Re: [PATCH v11 0/8] KVM: allow mapping non-refcounted pages

From: Sean Christopherson
Date: Wed Mar 13 2024 - 11:48:01 EST


On Wed, Mar 13, 2024, Christian König wrote:
> Am 13.03.24 um 15:48 schrieb Sean Christopherson:
> > On Wed, Mar 13, 2024, Christian König wrote:
> > > Am 13.03.24 um 14:34 schrieb Sean Christopherson:
> > > > What Christoph is objecting to is that, in this series, KVM is explicitly adding
> > > > support for mapping non-compound (huge)pages into KVM guests. David is arguing
> > > > that Christoph's objection to _KVM_ adding support is unfair, because the real
> > > > problem is that the kernel already maps such pages into host userspace. I.e. if
> > > > the userspace mapping ceases to exist, then there are no mappings for KVM to follow
> > > > and propagate to KVM's stage-2 page tables.
> > > And I have to agree with Christoph that this doesn't make much sense. KVM
> > > should *never* map (huge) pages from VMAs marked with VM_PFNMAP into KVM
> > > guests in the first place.
> > >
> > > What it should do instead is to mirror the PFN from the host page tables
> > > into the guest page tables.
> > That's exactly what this series does. Christoph is objecting to KVM playing nice
> > with non-compound hugepages, as he feels that such mappings should not exist
> > *anywhere*.
>
> Well Christoph is right those mappings shouldn't exists and they also don't
> exists.
>
> What happens here is that a driver has allocated some contiguous memory to
> do DMA with. And then some page table is pointing to a PFN inside that
> memory because userspace needs to provide parameters for the DMA transfer.
>
> This is *not* a mapping of a non-compound hugepage, it's simply a PTE
> pointing to some PFN.

Yes, I know. And David knows. By "such mappings" I did not mean "huge PMD mappings
that point at non-compound pages", I meant "any mapping in the host userspace
VMAs and page tables that points at memory that is backed by a larger-than-order-0,
non-compound allocation".

And even then, the whole larger-than-order-0 mapping is not something we on the
KVM side care about, at all. The _only_ new thing KVM is trying to do in this
series is to allow mapping non-refcounted struct page memory into KVM guest.
Those details were brought up purely because they provide context on how/why such
non-refcounted pages exist.

> It can trivially be that userspace only maps 4KiB of some 2MiB piece of
> memory the driver has allocate.
>
> > I.e. Christoph is (implicitly) saying that instead of modifying KVM to play nice,
> > we should instead fix the TTM allocations. And David pointed out that that was
> > tried and got NAK'd.
>
> Well as far as I can see Christoph rejects the complexity coming with the
> approach of sometimes grabbing the reference and sometimes not.
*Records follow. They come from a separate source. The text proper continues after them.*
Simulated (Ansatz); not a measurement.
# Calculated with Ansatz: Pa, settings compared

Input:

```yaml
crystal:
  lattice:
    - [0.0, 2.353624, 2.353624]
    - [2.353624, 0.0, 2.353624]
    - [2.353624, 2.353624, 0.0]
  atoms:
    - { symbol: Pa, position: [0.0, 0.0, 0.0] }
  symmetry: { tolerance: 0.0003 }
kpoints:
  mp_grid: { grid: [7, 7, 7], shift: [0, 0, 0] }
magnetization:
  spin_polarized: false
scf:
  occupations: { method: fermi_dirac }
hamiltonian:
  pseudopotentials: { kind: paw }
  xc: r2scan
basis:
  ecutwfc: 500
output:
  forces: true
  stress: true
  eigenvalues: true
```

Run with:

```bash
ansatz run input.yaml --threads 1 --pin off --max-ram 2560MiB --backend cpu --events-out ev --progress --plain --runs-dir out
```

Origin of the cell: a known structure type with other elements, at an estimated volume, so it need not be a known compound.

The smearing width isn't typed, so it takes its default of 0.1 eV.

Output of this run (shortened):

Unless I've wildly misread multiple threads, that is not Christoph's objection.
>From v9 (https://lore.kernel.org/all/ZRpiXsm7X6BFAU%2Fy@xxxxxxxxxxxxx):

On Sun, Oct 1, 2023 at 11:25 PM Christoph Hellwig <hch@xxxxxxxxxxxxx> wrote:
>
> On Fri, Sep 29, 2023 at 09:06:34AM -0700, Sean Christopherson wrote:
> > KVM needs to be aware of non-refcounted struct page memory no matter what; see
> > CVE-2021-22543 and, commit f8be156be163 ("KVM: do not allow mapping valid but
> > non-reference-counted pages").  I don't think it makes any sense whatsoever to
> > remove that code and assume every driver in existence will do the right thing.
>
> Agreed.
>
> >
> > With the cleanups done, playing nice with non-refcounted paged instead of outright
> > rejecting them is a wash in terms of lines of code, complexity, and ongoing
> > maintenance cost.
>
> I tend to strongly disagree with that, though.  We can't just let these
> non-refcounted pages spread everywhere and instead need to fix their
> usage.

> And I have to agree that this is extremely odd.

Yes, it's odd and not ideal. But with nested virtualization, KVM _must_ "map"
pfns directly into the guest via fields in the control structures that are
consumed by hardware. I.e. pfns are exposed to the guest in an "out-of-band"
structure that is NOT part of the stage-2 page tables. And wiring those up to
the MMU notifiers is extremely difficult for a variety of reasons[*].

Because KVM doesn't control which pfns are mapped this way, KVM's compromise is
to grab a reference to the struct page while the out-of-band mapping exists, i.e.
to pin the page to prevent use-after-free. And KVM's historical ABI is to support
any refcounted page for these out-of-band mappings, regardless of whether the
page was obtained by gup() or follow_pte().

Thus, to support non-refouncted VM_PFNMAP pages without breaking existing userspace,
KVM resorts to conditionally grabbing references and disllowing non-refcounted
pages from being inserted into the out-of-band mappings.

But again, I don't think these details are relevant to Christoph's objection.

[*] https://lore.kernel.org/all/ZBEEQtmtNPaEqU1i@xxxxxxxxxx